As an Indian national who spent my last two years in a North American country, I often think and wonder about the relationship between the security establishments including police and the common people of this land. I have neither witnessed a low profile individual scared of the police, hesitant to reach out to them for help, nor the security establishment being involved in their day-to-day life. However, to be frank, I still feel a ‘sense of fear’ towards the police which I believe has been inherited from my mother country, India. I am sure, I am no exception. Perhaps, this sense of fear dates back to the British raj era when India was under the jurisdiction of colonial powers. Majority of the Indian middle class people are unwilling to approach the security establishment for any help. Some critics comment that the Indian police are still in colonial hangover. Lathi charge still has daily shows in India.
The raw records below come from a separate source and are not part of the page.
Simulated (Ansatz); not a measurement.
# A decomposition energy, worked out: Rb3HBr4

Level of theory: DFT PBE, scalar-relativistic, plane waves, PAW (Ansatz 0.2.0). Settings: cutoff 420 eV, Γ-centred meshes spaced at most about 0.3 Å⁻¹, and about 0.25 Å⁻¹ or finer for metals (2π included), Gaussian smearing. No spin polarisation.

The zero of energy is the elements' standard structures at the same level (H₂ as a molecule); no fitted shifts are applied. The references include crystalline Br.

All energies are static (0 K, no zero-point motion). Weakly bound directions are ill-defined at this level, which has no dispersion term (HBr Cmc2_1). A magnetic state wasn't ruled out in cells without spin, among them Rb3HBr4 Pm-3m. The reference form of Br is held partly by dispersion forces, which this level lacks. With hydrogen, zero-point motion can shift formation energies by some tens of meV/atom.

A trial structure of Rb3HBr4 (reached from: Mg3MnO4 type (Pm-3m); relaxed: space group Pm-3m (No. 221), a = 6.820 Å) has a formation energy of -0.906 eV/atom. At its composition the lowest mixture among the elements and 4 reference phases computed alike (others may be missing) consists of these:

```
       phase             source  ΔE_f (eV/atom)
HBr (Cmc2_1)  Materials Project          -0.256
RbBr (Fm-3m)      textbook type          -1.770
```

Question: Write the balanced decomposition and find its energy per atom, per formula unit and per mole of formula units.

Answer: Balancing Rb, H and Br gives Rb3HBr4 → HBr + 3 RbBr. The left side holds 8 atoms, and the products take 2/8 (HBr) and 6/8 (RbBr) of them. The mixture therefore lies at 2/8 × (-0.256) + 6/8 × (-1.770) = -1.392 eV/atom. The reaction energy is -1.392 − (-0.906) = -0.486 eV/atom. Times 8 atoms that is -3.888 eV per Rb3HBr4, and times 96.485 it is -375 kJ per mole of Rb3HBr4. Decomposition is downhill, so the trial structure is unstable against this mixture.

Many of you couldn’t agree more on the fact that the recent happenings in India has made its “world’s largest democracy” status to swing on hinges. In his 2021 book, ‘The Silent Coup’ Josy Joseph, an Indian investigative journalist unveils a chilling account on the history of India’s deep state. To be frank, the writer’s findings and conclusions were quite unsurprising in the present scenario, perhaps due to the familiarity with many news stories and features in bits and pieces, but what makes the book exceptional is the solid narration based on conclusive evidences on how the political fraternity and the security establishment including military, police, intelligence bureaus and investigative agencies are intertwined, which is supposed to remain as independent entities.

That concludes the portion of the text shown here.